A very on-target column by Cato’s Leon Hadar argues that the United States should keep a low profile when it comes to the Middle East.
Not only is the situation pretty much an intractable civil war over long-disputed territory, but there’s no convincing rationale for why the United States should stick its neck out. In addition to sending Colin Powell in with a pair of kneepads so he can beg and plead for some kind of peace, some pundits say the U.S. should send troops into the region to help out. Hadar writes:
But those critics have still to come up with a rationale for placing the Israel/Palestine conflict at the top of U.S. foreign policy. Or, to put it differently, they should explain to the American people why a benign neglect approach toward that conflict would have an adverse affect on core U.S. national interests. In fact, raising the U.S. diplomatic and military role as part of a Palestinian-Israeli peacemaking strategy would not only harm U.S. interests, it would not help resolve the bloody dispute.

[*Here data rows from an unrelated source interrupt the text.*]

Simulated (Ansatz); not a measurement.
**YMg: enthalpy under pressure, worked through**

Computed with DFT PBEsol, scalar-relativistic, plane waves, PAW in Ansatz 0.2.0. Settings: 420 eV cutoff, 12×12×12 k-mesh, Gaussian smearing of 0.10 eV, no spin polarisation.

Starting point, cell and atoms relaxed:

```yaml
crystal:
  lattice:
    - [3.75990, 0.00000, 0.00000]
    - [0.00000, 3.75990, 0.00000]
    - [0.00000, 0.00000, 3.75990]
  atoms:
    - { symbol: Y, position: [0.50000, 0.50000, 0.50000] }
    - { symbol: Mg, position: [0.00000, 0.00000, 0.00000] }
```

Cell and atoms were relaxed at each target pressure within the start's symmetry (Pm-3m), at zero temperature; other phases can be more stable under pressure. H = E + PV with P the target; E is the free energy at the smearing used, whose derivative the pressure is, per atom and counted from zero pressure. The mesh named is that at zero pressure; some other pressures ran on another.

Right on the money. We have a lot to lose in the Middle East — and Sept. 11 suggested to a small extent what has already been lost — but very little to gain. The future of Israel is a worthwhile concern, and all decent people want to see an end to the bloodshed in the region, but not only does an American heavy hand heighten our country’s security risk, it delays the day of reckoning when the two parties –realizing that there’s no one to look to for salvation but each other — will work out some kind of agreement, no matter how unsatisfactory to both parties.
I have no problem with having the U.S. diplomatic corps act as an “honest broker,” but the United States should get its dogs out of the fight. Stop funding Israel, Egypt, etc., and let these two puppies fight it out until their too tired and need to lick their wounds.